This is located beside one of two Scherzer Bascule Bridges on the North Wall Quay.
A bascule bridge is a moveable bridge with a counterweight that continuously balances a span, or "leaf", throughout its upward swing to provide clearance for boat traffic. It may be single or double leafed.
The name comes from the French term for balance scale, which employs the same principle. Bascule bridges are the most common type of movable span because they open quickly and require relatively little energy to operate, while providing the possibility for unlimited vertical clearance for marine traffic.
There are three types of bascule bridge designs, and counterweights required to balance a bascule's span may be located either above or below the bridge deck.
The fixed-trunnion (sometimes a "Chicago" bascule) rotates around a large axle that raises the span(s). The Chicago bascule name derives from the location where it is widely used, and is a refinement by Joseph Strauss of the fixed-trunnion.

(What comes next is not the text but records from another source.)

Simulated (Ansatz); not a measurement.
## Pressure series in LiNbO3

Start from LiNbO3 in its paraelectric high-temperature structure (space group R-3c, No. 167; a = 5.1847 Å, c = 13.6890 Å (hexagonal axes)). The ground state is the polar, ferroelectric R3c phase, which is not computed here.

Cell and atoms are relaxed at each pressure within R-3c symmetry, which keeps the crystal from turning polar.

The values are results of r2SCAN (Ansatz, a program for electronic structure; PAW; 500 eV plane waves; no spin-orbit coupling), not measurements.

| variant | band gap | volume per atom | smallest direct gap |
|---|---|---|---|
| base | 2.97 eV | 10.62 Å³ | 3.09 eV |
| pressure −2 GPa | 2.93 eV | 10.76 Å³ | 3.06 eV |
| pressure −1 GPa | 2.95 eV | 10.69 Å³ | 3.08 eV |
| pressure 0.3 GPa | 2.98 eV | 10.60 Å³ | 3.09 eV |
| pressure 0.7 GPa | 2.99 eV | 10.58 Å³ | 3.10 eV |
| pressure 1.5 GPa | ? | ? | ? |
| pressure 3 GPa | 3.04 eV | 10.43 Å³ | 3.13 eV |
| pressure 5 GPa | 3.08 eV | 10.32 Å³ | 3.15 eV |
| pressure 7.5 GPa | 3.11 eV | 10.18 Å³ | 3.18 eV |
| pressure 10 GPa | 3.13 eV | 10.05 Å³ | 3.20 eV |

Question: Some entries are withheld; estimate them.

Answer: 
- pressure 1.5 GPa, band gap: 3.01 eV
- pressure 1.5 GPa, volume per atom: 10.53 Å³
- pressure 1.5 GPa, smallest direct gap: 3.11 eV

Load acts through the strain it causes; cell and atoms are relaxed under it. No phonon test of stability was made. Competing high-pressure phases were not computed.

The rolling lift trunnion (sometimes a "Scherzer" rolling lift), raises the span by rolling on a track resembling a rocking chair base. The "Scherzer" rolling lift is a refinement patented in 1893 by the American engineer William Donald Scherzer.
The rarer Rall type combines rolling lift with longitudinal motion on trunnions when opening. It was patented (1901) by Theodor Rall. One of the few surviving examples is the Broadway Bridge (1913), in Portland, Oregon.